NEW YORK (AP) — While Martin Scorsese and Thelma Schoonmaker were holed up in an apartment cutting “Raging Bull” — an intense process that would have consumed the thoughts of most filmmakers — Scorsese told his editor to take a break. He had a movie he needed to show her.

“He said, ‘You have to see this one,’” recalls Schoonmaker.

Scorsese was by then already a passionate fan of the films of Michael Powell and Emeric Pressburger, the British filmmaking duo known as the Archers. He considered Technicolor films like “The Red Shoes,” “The Life and Death of Colonel Blimp” and “A Matter of Life and Death” to be masterpieces. But he had held off watching their 1945 black-and-white Scottish romance, “I Know Where I’m Going!” fearing it might be “a lighter picture.” Something about that title. And besides, just how many masterworks could Powell and Pressburger have made?

Yet Scorsese was coaxed into screening it with his friend Jay Cocks the night before shooting began on “Raging Bull.”

“I couldn’t have been more wrong,” Scorsese recalled in an email. “It was funny, it was exciting, it was truly mystical and it was deeply stirring. I’ve seen ‘I Know Where I’m Going!’ many times since then — so many times, in fact, that I’ve almost lost count — and I’m always moved and always surprised every time, and I’m held in suspense right up to those amazing final moments.”

On Monday, Scorsese and the film restoration nonprofit he founded, the Film Foundation, will launch a new virtual theater, the Film Foundation Restoration Screening Room. Every month, for one night only, films that have been restored by the Film Foundation will be presented in free online screenings accompanied by discussions from Scorsese and other filmmakers. The screening room begins, naturally, with the restoration of “I Know Where I’m Going!”

Since it was released in the waning days of World War II, “I Know Where I’m Going!” has played a unique role in the hearts of moviegoers. It isn’t the most celebrated Powell and Pressburger film, nor is it regularly listed on all-time lists. Instead, it’s a movie that tends to be shared moviegoer to moviegoer, like a cherished gift or family treasure. It’s a buried gem that anyone who’s ever seen it wants to tell everyone about. “You have to see this one” is how most conversations about “I Know Where I’m Going!” begin.

“At the end of the war, people had suffered so much,” says Schoonmaker, speaking recently by phone. “And here is this movie that lifts your heart.”

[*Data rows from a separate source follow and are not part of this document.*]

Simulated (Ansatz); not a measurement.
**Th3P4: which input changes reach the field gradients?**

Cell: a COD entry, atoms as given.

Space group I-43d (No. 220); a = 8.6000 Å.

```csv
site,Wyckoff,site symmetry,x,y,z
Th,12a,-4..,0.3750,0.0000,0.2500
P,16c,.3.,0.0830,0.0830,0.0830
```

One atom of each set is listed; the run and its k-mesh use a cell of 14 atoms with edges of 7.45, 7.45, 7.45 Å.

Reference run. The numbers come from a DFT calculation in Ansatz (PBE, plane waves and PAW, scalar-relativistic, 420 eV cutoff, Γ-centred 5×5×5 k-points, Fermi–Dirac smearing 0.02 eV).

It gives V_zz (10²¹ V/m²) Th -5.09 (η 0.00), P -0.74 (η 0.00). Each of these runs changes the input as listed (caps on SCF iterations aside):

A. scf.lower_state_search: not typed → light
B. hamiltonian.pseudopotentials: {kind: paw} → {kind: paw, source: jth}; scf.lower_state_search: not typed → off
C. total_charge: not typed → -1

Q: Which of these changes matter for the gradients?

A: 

Shortly after seeing “I Know Where I’m Going,” Powell visited Scorsese, who encouraged Schoonmaker to come along to dinner. They hit it off and by 1984 were married. Powell died in 1990; Pressburger in 1988. Ever since, Schoonmaker and Scorsese’s have dedicated themselves — when they’re not making films (they’re currently finishing the edit on “Killers of the Flower Moon,” an expansive crime film for Apple about the 1920s murders in Oklahoma’s Osage Nation )— to restoring Powell and Pressburger’s movies. Scorsese recently signed on to narrate a documentary on their films. For years, Schoonmaker has been combing through Powell’s diaries with the hope of publishing them.

“I inherited that,” says Schoonmaker, Scorsese’s celebrated longtime editor. “Michael, when he died, left a little furnace burning inside of me. What keeps me going is loving and trying to get other people to love his work.”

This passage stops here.